It’s been a lovely week, and I feel much better for the warm spring sun and the longer nights. I’m not a great lover of heat, but I must admit I’m a bit of a daylight junkie.
Pretty much everything is in full flower in the garden and out in the countryside. There are just a few of the larger trees yet to come into full leaf, but they won’t be long.
Yesterday I noticed we’ve got new residents in our house. High up on the side wall of the house, there’s a hole in the brickwork, about one inch in diameter. There were a couple of large bumble bees flying around near it and I stood and watched as they disappeared into the hole and reappeared a minute or so later.
My first reaction wasn’t printable, as I had visions of a large nest in the loft. I went up and checked, but they’re not nesting inside the house, which is a huge relief. I wasn’t sure what to do, so I searched the internet for suggestions and came across the website of the British Bee Keeping Association (BBKA). Reading through their forum, I found plenty of people who have had bees nesting in their walls.

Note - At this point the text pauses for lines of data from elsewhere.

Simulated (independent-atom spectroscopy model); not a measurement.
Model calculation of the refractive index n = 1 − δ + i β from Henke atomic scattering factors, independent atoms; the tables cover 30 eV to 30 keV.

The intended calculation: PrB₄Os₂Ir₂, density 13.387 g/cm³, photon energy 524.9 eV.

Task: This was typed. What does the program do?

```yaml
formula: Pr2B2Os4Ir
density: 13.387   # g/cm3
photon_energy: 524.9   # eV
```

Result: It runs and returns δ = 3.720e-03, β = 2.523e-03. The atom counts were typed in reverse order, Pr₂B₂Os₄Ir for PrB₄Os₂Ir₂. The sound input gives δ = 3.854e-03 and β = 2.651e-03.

The BBKA’s advice is not to worry. They’re very unlikely to be a huge colony of honey bees, which can number tens of thousands. If they’re bumble bees we might get a hundred or so in the nest, but they are completely harmless, won’t do any structural damage to the walls and will be gone by September. The general view on the BBKA site is to relax, enjoy watching the bees and be grateful that they’ve chosen our wall to set up home in.
So that’s what we’ll do. Later in the summer when there’s more activity in the nest, I’ll set up my camera with a telephoto lens on it and write a Bee Special for the blog. It’s true what journalists say: everything’s copy.
This Friday I’m publishing a photo-essay Death at Deerpark House. At the beginning of May we rented an eighteenth century hunting lodge with some friends and spent a couple of nights playing a murder mystery. Look out of it tomorrow.
Other than that I’m still in the middle of a intensive reading phase, working my way through CP Snow’s Strangers and Brothers sequence of novels. I’ll review them on this blog when I’ve read all eleven novels in the series. For some reason these books really fascinate me.
I hope you’re all having a good time, so until tomorrow, take care.
Late to the party. I know.
Me and the family Redfern have some resident bumbles living in our eaves.
My first reation was similar to yours. It turns out they are no harm to the house or humans within. We are proud to have the busy creatures to stay.
I’m loving the website, its a pleasant read.
Good luck with the bees and thanks for the compliment.